When do solicitors charge

Hi all,
One learning I had from this forum is that always show contract to your solicitor before making an offer. Now every buyer attends a lot of inspections and shortlists a lot of properties to make an offer upon. e.g. someone may make an offer on 5 properties in 2 months but may not get any of them.

Does that mean he/she needs to pay the solicitor 5 times just to have a look at the sale contract and determine loophooles/introduce conditions. Or the solicitor only starts charging once the offer is accepted. How does it work?

What strategy can you adopt to make sure you pay solicitor/conveyancer only for the serious deals.
 
Some solicitors will include the initial review of a section 32 as part of their conveyancing service, others will charge for this, or they may start to charge if you start showing up with a lot of them.

You do get a 3 day cooling off period on a real estate contract. Most people use this period of time to review the section 32.
 
Can you add a clause to some effect of :subject to solicitors approval?
So then when the offer is excepted they can check everything? Without wasting time and money before a deal is negotiated.

For the likes of wa where there is no cOoling off period?

Cheers
 
Depends on your relationship with you solicitor. We bought 2 with ours and when our daughter was going to auction he said if she doesn't get it don't worry as he knew we'd bge buying more. He has looked at a few for us with no charge.

For auction I just ask him to have a quick look and let me know if there's anything that looks like a problem. It doesn't take that long if you have read loads of contracts. They are usually a basic contract just with special conditions.

I always read it first. If there's anything I don't understand I ask him.
 
Depends on your relationship with you solicitor.
It doesn't take that long if you have read loads of contracts. They are usually a basic contract just with special conditions.

I always read it first. If there's anything I don't understand I ask him.

Thanks your comments make sense for an experienced buyer having at least one solicitor up their sleeve.

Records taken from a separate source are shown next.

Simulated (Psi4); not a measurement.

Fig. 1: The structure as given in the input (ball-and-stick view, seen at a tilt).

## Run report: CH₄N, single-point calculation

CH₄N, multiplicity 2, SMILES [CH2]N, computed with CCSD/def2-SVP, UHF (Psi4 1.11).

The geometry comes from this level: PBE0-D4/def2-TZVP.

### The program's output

What strategy should a newbie (who doesn't know how to decipher contracts or have a rapport with the solicitor) adop? Is it possible to somehow assure the solicitor that whenever the sale goes through, the newbie will use the same solicitor and pay all their legal fees and disbursements at that time.

Hard to believe that people pay fees just to get a second eye on Section 32 for every offer they make:D
 
My solicitor includes in the fee but seriously most contracts are just the same old thing. The only changes would be in the 'special conditions' and most of these are just rehashing the general conditions anyway but trying to word it more tightly.